At first it was just weakness he suffered from, then confusion, then he had trouble drinking from a straw. Next he found it difficult to walk, then difficult to stand, then difficult to even hold a spoon. His arms were weak, but more than that each day it seemed as if his hand was folding in on itself, becoming more claw-like. 

It only took ten days to go from the doctor's prognosis to my dad's last breath. The whole time I kept wishing time would slow down, so I could treasure the moments that were left.

I remember the last full sentence he said out loud:  it was "I guess I'm not perfect," after a scary moment when he almost fell.

I remember the last meal he ate: it was Breyers vanilla ice-cream. The day after his hand stopped working, he let me feed him. Spoonful after spoonful it went down. I refilled his bowl twice.

I remember the last word he spoke: It was "Yes", after I came back after dinner one night asked if I should put some music on.

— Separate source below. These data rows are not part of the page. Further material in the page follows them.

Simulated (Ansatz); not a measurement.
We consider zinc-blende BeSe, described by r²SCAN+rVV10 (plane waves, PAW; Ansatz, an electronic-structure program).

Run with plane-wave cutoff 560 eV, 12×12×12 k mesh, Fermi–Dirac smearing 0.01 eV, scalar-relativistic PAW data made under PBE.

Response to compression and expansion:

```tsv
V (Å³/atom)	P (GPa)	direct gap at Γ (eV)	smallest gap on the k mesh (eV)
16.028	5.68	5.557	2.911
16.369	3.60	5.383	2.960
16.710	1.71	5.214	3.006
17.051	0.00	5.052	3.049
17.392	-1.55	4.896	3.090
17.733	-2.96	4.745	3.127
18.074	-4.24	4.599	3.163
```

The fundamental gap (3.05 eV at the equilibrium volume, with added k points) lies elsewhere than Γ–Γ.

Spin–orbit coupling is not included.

Mom and Dad on their 50th Anniversary, 2011
I remember his last laugh:  It was just a grunt really, later that same night, after I put on the Baroque Harp music that was his favourite. I lay down next to his mostly immobile body, not sure if he could hear me, or if he was even awake. I wasn't sure what to do, so I started telling him some of my favourite memories. I talked about the time when I was eight and he visited me at summer camp and I was so glad to see him I wouldn't let go of his leg for fifteen minutes. I talked about the time when I was twenty and I forgot my birth control pills at their house, and when he mailed them to me he enclosed a beautiful letter. And then I talked about the time when I was in highschool and he took my mom out on a chilly November night to the Chateau Grill for their anniversary, and I was sitting cozily at home watching The Dukes of Hazzard until the phone rang, and it was him, saying he forgot his wallet, and could I bring it out to them. It was the forgotten wallet that made him laugh.


They were far too fleeting, all those "lasts."  And now I'm confronted by firsts. December will  be the first Christmas without him. And before that November will bring the first wedding anniversary my mom will have to celebrate alone. And six days ago on October 24th, it was his birthday; he would have turned 90.

I had strange dreams all last week leading up to it. In one I walked into a room and there was my dad, sitting at a table, talking to a couple of people. "But you can't be here," I said. "You're dead."  Since he was a figment of my imagination I expected him to disappear, but he didn't. He just kept talking to the two people, until eventually I woke up. Later, I was full of regret. Even if he was a figment, why did I try to make him disappear? I should have gone to him, hugged him, told him happy birthday at least.
  
It was Wednesday when I had that dream. Then Thursday came. And then Friday, his birthday. I felt like anything I did to mark it would feel unsatisfying. Because he's gone, and nothing can change that, not lighting a candle, or saying a toast, or writing a Facebook post. I went through my day as if it were ordinary, and at the end of it, as I went to bed, I picked up a book that's been at my bedside for months.
 
When I signed The Complete Idiot's Guide to String Theory out from the library, I wanted to occupy my brain with something that would make day to day life recede into insignificance. It's worked for the most part. Climate change and ISIS and even my dad's death are hard to keep in mind when I'm trying to get my head around why the fundamental building blocks of matter are supposed to be tiny wiggling rubber bands. Apparently one of the first things you need to understand is Einstein's theory of relativity, so on Friday night I read about that.

I used to think I had a handle on relativity: time slows down when you approach the speed of light. That's why in Planet of the Apes, when Charlton Heston comes back from his 18 month voyage he discovers an earth where two thousand years has passed. But beyond the potential for clever plot devices, I'd never thought about the implications. It turns out time slows down exponentially the faster you go, and ultimately when you reach the speed of light, time does not pass at all.What that means for photons, which travel constantly at the speed of light, is that time does not advance. The eight minutes it took for the sunlight in this picture to travel from the Sun to my Starbucks cup, from the photons' point of view, did not happen. Photons do not age, or get wrinkles, or celebrate birthdays.

On Friday night as I put down the book, I found this idea comforting. Perhaps the passage of time wasn't as inevitable as I thought.